Latin America, crossroads of Russian intelligence

(To Renato Caputo)
02/10/23

In the last 18 months, suspected Russian spies have been discovered across Europe, from the Netherlands to Norway, from Sweden to Slovenia. Many of them have something in common. Analyzing the cover identities of the arrests revealed that Latin America remains, as during the Cold War, a launching pad for Russian spies who are then sent to carry out their activities in the United States and Europe.

We consider Victor Muller Ferreira, a “Brazilian” arrived in The Hague in April 2022 to undertake an internship at the International Criminal Court, only to be discovered by the Dutch counter-espionage with the collaboration of the US one. His true identity turned out to be another: Sergey Vladimirovich Cherkasov, an intelligence agent who worked for the GRU - the Russian military intelligence service - under a false identity, rather than under diplomatic cover.

“Illegal” agents are long-term, undercover operators. Not spying under the protection of jobs in embassies and diplomatic passports, they assume other identities and try to blend in with the population of the countries where they move. If caught, they could face long-term prison sentences.

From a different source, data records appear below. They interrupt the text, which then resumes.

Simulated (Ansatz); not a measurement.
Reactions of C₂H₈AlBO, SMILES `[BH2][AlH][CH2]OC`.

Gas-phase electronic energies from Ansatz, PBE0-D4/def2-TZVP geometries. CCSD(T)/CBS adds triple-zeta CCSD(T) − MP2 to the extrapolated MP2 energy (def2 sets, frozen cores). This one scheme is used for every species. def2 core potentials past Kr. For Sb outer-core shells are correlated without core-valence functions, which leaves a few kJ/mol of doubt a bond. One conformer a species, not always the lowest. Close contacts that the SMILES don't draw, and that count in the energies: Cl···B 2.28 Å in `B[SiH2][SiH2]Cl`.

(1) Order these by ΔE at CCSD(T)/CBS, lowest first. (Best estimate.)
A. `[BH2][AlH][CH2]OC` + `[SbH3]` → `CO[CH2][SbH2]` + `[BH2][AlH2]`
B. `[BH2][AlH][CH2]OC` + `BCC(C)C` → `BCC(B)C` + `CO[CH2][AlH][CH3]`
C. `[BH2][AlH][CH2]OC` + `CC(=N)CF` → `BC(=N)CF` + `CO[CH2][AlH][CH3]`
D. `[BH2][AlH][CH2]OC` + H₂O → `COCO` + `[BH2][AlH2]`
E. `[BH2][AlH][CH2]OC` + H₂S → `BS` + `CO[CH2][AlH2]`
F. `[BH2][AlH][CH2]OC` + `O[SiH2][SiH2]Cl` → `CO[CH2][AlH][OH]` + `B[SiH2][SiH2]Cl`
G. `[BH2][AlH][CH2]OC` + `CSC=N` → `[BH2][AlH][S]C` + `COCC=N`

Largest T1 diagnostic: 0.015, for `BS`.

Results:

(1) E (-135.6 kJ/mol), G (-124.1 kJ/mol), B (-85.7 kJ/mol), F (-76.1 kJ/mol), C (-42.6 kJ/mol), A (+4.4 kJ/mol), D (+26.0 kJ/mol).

But Cherkasov's case is not an isolated case. Josè Assis Giammaria was arrested by Norwegian security officials on charges of being a spy in the service of Moscow. He said he was a researcher Brazilian at the University of Tromso, where he worked on Arctic issues. Colleagues are still unable to recover from the shock. “We didn't expect this and we're still trying to process what happened.”, says an associate professor at the university. The rector described him as a committed and sociable researcher. His true identity is that of Mikhail Valerievich Mikushin, also a GRU officer.

In December, in Slovenia, Maria Mayer and Ludwig Gish were arrested, having settled in the Slovenian capital, Ljubljana, in 2017 with two young children. After six years, they were arrested because it was discovered that they were spying for Russia. They passed themselves off as a couple."Argentina”, but in reality they were members of the SVR, Russia's foreign spy agency.

Gerhard Daniel Campos Wittich is also a GRU agent who passed himself off among his circle of acquaintances as an expert in "3D printing". His true identity was exposed when his wife Irina Alexandrova Smireva (this is Maria Tsalla's real name) was also unmasked. The wife's false identity was taken from a child who died in 1991. This technique is frequently used by Russian intelligence services.

But what could be hidden behind an apparently harmless activity like 3D printing? There are two hypotheses. The most harmless explanation is that it's a convenient cover story. You buy a few printers, talk excitedly about 3D printing, and no one will ever ask you any questions. Another, more disturbing hypothesis is that 3D printing could be used for spying. He may have used this ploy to get close to prominent elements of the Brazilian army.

To understand how plausible this could be, just think of another case of espionage from the past. In 1945, the Russians presented a wooden copy of the Great Seal of the United States to the American ambassador in Moscow. Apparently sculpted by schoolchildren, the ambassador placed it in his office. The passive monopole antenna inside was not found for six years and was only discovered by accident.

Moscow, even in Soviet times, has long considered the Americas as a good place to build the false identity of these undercover agents. 

Konon Trofimovich Molody, to name just one example, had a successful espionage career in Britain as Gordon Arnold Lonsdale, apparently a Canadian businessman, from 1953 to 1961.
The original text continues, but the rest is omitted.